In a recent article titled "Rigorous standards urged for 401(k) plans" (Pensions & Investments, Feb. 17), William J. McHugh, treasurer of Novartis Corp., provided his insights into the 401(k) industry and the "potentially turbulent" period that lies ahead. The quotes for the article were taken from a speech Mr. McHugh made at the 1997 Pension & Investments Defined Contribution/401(k) Conference.
His comments suggested some plan sponsors are sidestepping their fiduciary responsibility when it comes to the appointment of investment managers, the creation of investment guidelines and the monitoring of investment activities. A longtime proponent of "unbundled" plans, Mr. McHugh went on to imply that increased plan sponsor reliance on full-service or bundled providers is at the root of the problem.
While Mr. McHugh and other plan sponsors quoted in the article do make some valid points, let's take a moment to examine the primary reason bundled providers, mostly mutual funds, have become so pervasive in the 401(k) business during the past decade.
Bundled providers have recognized that the end users of qualified defined contribution plans are the plan participants.
Efforts by the mutual fund industry and bundled providers to tailor 401(k) products and services to plan participants have resulted in such innovations and investor benefits as:
Technology as a means to deliver more responsive and individual service to participants - from the 800 phone lines to the Internet;
Enhanced educational materials that have made participants better investors; and
More investment choices ranging from "lifestyle funds" to self-directed brokerage accounts.
In addition, the suggestion by Mr. McHugh that self-directed brokerage accounts or mutual fund windows are options that could compromise a sponsor's ability to act as a fiduciary is nothing more than fear-mongering. Mr. McHugh and his colleagues need to recognize that not all plan participants are alike.

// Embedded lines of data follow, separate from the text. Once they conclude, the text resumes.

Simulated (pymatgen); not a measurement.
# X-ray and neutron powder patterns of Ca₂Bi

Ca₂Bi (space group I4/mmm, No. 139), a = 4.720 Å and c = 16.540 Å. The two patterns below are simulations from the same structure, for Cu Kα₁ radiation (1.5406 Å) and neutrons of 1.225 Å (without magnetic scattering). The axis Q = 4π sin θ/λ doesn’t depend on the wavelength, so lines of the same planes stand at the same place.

Frankly, it is counter-intuitive to suggest the chief financial officer in the corner office should have the same investment choices as an entry level employee. Not only should plan participants have the choice of a wide variety of investment vehicles, they want and deserve education and administrative tools that address their individual needs. This "audience of one" approach will be the next revolution in an industry that has long been plagued by a "one size fits all" mentality.
Mr. McHugh and his colleagues also fail to understand a very significant fact regarding this business. Studies clearly show that in the long run the majority of a plan participant's account balance can be attributed to the investment class that is chosen, not the performance or fees of the manager being used. Thus, the plan provider that does a better job of getting employees into the plan and into the appropriate asset classes probably will better serve participants - not the provider with the absolute lowest investment management fees.
Finally, one company treasurer estimated that by using low-expense commingled funds, the company could save their participants 34 cents per day. But participants in his plan probably would have to give up the following:
Daily price access via newspapers;
Increased disclosure due to the Investment Company Act of 1940;
Increased awareness of their funds due to publications like Morningstar or Money;
Better technology such as imaging, Internet access or voice recognition; and
Lower administrative and employee education fees.
Slightly higher investment management fees quite often help pay for these services. The data are clear: The amount of money in mutual funds confirms participants believe the benefits shown above are clearly worth 34 cents per day. Or to put it another way, when participants pick up their 401(k) statement, they do not take off their "retail hat" and put on their "institutional hat."
Mutual funds have gathered market share because they have recognized that the end users of these plans are the participants. So, in all humility, we would suggest mutual funds and bundled providers deserve significant credit (along with a robust stock market) for the vastly increased retirement nest egg that participants now enjoy.
Thomas R. Kmak is senior vice president of institutional marketing and service for American Century Investments, Kansas City, Mo., formed from the combination of Twentieth Century Mutual Funds and The Benham Group.